What if properties could be inherited?

What if properties could be inherited?

This is my first post in this forum. I’ve been a quiet user for a long time – my vault has grown to around 7,500 notes over the years, and Obsidian has become the central nervous system for most of my thinking. But I’ve never engaged with the community, so if I’m retreading old ground or missing something obvious, I appreciate your patience.

I want to sketch an idea that’s been nagging at me, not as a polished proposal but as a starting point for conversation. Maybe it already exists and I haven’t found it. Maybe there are good reasons it doesn’t. I’d genuinely like to know.


Where this comes from

My vault is a mixed-use environment. There’s a Zettelkasten core with atomic notes and dense linking. There are long-form writing projects – I’m working on a crime novel series, which means folders full of scene drafts, character sketches, and plot outlines. There’s technical documentation: wikis, guides, how-tos for various tools and workflows. And there’s everything in between.
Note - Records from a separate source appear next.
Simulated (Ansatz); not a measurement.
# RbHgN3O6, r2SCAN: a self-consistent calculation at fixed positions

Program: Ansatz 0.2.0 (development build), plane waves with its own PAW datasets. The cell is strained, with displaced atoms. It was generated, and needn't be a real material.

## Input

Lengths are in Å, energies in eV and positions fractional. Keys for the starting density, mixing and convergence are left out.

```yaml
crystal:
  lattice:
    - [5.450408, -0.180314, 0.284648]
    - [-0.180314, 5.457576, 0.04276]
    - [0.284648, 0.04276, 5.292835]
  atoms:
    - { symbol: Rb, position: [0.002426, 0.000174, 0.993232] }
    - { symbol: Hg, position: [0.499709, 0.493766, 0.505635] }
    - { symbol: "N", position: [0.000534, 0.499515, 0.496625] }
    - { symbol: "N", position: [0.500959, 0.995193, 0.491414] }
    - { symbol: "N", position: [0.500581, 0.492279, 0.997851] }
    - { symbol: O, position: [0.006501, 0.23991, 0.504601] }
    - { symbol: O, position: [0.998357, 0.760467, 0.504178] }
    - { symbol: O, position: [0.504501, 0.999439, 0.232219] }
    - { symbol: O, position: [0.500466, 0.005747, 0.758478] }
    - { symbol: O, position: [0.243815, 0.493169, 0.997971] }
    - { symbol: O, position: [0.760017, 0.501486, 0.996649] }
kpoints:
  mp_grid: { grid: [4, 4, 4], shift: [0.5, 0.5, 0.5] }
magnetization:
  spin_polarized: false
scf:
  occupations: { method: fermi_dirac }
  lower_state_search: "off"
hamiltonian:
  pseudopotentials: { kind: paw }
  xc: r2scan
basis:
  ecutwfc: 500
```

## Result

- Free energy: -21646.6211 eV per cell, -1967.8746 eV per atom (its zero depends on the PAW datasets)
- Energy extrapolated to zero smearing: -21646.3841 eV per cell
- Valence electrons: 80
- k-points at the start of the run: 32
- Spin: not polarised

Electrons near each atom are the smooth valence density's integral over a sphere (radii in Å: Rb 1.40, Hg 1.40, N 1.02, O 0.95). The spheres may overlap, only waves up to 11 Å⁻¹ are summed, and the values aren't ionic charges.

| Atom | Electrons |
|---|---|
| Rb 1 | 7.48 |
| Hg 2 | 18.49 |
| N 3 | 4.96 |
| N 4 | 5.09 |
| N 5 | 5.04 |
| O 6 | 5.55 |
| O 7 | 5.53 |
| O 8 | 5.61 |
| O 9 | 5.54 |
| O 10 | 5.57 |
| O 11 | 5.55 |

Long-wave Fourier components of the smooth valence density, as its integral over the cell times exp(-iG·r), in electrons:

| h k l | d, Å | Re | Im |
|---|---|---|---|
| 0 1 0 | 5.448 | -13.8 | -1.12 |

Over time, metadata has become both essential and burdensome. I rely on properties to filter, sort, query, and organize. Dataview runs on them. My project dashboards depend on them. But maintaining them has become a quiet time sink.

The pattern is always the same: I create a new note in a project folder. I open a template or copy frontmatter from a sibling note. I paste. I adjust. Weeks later, I decide the project needs a new field – say, pov-character for tracking narrative perspective. Now I need to add that field to dozens of existing notes. Or I rename a status value from draft to first-draft for clarity. Search and replace, hoping I don’t accidentally mangle something.

Every note is an island. They don’t know they belong together.


The core idea

What if properties could be inherited?

Imagine a project folder that defines a schema: “Notes in this folder have a project field with value hamburg-noir, a status field with default idea, and a protagonist field that must be filled in.” Every note I create there inherits these properties automatically. I don’t write them – they’re just there, flowing down from the folder.

If I set status: revision locally in a note, that overrides the inherited default. But if I don’t, it stays idea. If I later change the folder-level default from idea to concept, every note that hasn’t overridden it updates automatically. One change, one place, propagates everywhere.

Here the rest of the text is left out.